Thursday, February 11, 2010

Second Lesson, still enthralled!

Had my second lesson tonight. My instructor started teaching me what's known as "ground work", which is working the horse while, you guessed it, you stand on the ground. It's helpful because you can direct the horse without having to be on them, which can be safer, but also helps to strengthen the stuff you're teaching them so when you are on them, it's alot more pleasant for both of you.

It was really weird to command a horse with mostly body language- it really makes you focus on your own corporal self- I think in the long run it could help the human become more aware of their own body, it's position and posture, and how they're presenting themselves to the rest of the world. So I guess you could say it's training for humans too.

My teacher taught me how to direct the horse with hand gestures (no, not that kind!) and voice/noise commands. With a pointed finger and a cluck, the horse began to move around the ring. If I moved my body to a certain side, the horse would either speed up or stop. I guess it's all about herd mentality, and being a prey animal makes you pretty aware of subtle changes in the human in the center of the ring. By backing up after stopping them, they would move towards me, which is useful for catching them to halter them. I really need to become more aware, because more often than not, the horse would stop because I stepped the wrong way- I'm sure the horse was confused as to why I was issuing conflicting commands!
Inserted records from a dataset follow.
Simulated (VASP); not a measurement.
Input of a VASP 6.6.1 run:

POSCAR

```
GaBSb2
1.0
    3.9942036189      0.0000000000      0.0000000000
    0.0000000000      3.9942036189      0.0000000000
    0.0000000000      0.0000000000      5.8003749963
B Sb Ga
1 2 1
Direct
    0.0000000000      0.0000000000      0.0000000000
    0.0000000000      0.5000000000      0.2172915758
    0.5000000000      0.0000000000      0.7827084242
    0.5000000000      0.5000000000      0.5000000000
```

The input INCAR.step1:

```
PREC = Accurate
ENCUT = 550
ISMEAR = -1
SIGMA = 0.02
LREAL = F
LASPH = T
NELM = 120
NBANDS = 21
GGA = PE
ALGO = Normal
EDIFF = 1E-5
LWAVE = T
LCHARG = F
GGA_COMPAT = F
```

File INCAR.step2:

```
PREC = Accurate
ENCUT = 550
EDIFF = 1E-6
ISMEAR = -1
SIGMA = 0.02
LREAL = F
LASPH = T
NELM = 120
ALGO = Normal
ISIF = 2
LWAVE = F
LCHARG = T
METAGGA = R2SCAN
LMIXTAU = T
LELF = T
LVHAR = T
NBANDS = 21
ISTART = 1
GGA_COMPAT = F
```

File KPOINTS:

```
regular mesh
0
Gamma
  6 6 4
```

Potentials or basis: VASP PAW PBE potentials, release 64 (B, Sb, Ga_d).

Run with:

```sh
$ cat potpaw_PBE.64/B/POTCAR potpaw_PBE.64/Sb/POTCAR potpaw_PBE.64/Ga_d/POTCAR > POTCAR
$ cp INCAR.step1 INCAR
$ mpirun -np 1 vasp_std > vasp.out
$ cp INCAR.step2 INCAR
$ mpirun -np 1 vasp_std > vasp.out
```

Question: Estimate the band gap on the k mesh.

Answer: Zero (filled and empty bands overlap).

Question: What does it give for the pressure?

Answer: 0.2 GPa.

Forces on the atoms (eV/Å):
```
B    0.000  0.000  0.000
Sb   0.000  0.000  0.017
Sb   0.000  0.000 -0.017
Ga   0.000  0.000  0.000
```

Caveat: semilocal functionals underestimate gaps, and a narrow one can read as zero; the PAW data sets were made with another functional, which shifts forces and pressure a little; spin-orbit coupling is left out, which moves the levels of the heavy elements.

Next up, Rain was saddled and waiting for me- I still have issues heaving myself up and over the horse without feeling like the horse is going to splat underneath me from a broken back. I did feel more comfortable tonight in the saddle than I did last time- my hands landed right on my thighs and it didn't feel out of place. My teacher led Rain around a few times, then gave me instructions on how to hold the reins properly and how to use them to tell the horse what I wanted. Then she had me run through all of the directions until she was sure I grasped the basic concept. Rain was a little lazy, which is good for a beginner like me- I never felt uneasy or unsure of being on her, and if I stopped focusing on what I was doing, she would stop, and that would snap me back into focus.

Before I knew it, time was up, and I dismounted ever so gracefully (if you call fumbling about with your legs and dangling with your butt in the air graceful, that is) and we led her to the cross tie area to take off her tack.

There's something that's comfortable about a barn full of horses at night, with the arena lights on, cool air blowing in, and the calm of dark outside....maybe I'm destined to be a night rider?